In the embarrassed aftermath I experienced, Paul Kim came up to introduce the theme in this fantastic display of his God-given talents: Beatboxing. I don’t remember how the talk went, for my notes are all jumbled as well as few and far between, but it focused around two of Jesus’ last words on the cross: I Thirst
Not only was Christ saying that He was literally thirsty, but that He was thirsting for us. For our redemption.  We ourselves have a thirst for the infinite, and it allows us to discover the living God in His greatness.  That was what stood out to me, and it was with that knowledge that we broke for small groups to digest that thought (rather quickly) before heading for our sleeping quarters.

I didn’t sleep well. You can see why below, but it had to be done. It wasn’t so much the arrangements as it was the conditions I slept under. Humid air doesn’t agree with me, and that was the big thing. My scapular was damp against my chest from my uncharacteristically quick and speedy shower, and beyond making it rather uncomfortable, it might have actually left a mark.  Plastic.  Blah.


I woke up, made it to breakfast quickly alongside Kevin, and just sat, munching on food at the rally point: The Saint Francis statue, claimed by Saint Gertrude’s.

It was a quiet, sunny day, and I kept deliberating at the bookstore, trying to decide whether to buy t-shirts. Spoiler alert: I gave in eventually.

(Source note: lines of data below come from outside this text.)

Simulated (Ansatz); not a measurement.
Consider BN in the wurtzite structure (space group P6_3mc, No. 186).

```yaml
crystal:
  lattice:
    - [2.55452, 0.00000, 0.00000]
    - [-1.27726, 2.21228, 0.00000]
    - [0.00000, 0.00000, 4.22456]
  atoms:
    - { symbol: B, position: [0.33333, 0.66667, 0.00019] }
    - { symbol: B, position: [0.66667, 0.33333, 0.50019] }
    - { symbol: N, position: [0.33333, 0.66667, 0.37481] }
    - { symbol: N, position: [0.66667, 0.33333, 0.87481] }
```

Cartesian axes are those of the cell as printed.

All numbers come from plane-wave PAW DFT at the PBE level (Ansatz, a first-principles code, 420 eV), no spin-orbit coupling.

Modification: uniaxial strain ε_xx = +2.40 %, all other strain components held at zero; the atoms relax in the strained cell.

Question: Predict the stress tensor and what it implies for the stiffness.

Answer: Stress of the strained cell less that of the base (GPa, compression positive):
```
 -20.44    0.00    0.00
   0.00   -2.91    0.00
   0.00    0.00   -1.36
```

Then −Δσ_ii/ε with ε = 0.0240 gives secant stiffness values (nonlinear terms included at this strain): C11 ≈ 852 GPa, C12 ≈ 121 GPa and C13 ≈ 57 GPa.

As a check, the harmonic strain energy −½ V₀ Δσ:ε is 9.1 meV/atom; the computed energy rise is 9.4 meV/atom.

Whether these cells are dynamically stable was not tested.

We had our morning session and Mass, and it was just as joyful as I remembered from last year, if a bit more cramped than normal, my knees pressed into the chair in front of me as I knelt.

And then… the men’s session at the Glory Tent. It’s a real thing, look it up maybe.  Manhood. What our speaker had to say about it was not what one might expect, and yet it was brilliantly inspiring. He started off his talk by drawing from his own experience about his past before he committed to his faith. By the end, he had found his way to, not what I would call the other end of the spectrum, but another image of great importance to understand: Priesthood.

The two images intertwined as he told us about his wife’s near death experience, how he had fervently prayed and begged for her life, and how other Fathers, priests, had come to his aid.  Three answered the call, and they were there with him, two sides of that same coin of Fatherhood, both images of true manliness, united.  I can hardly articulate what needs to be said, and yet I can easily say that it affected me.
To one side, that heart wrenching begging, that crying out, that protective spirit that can’t bear to see those you love suffering… that’s me.
And yet on the other, another aspect that I desire: that calm trust in the Lord’s mercy.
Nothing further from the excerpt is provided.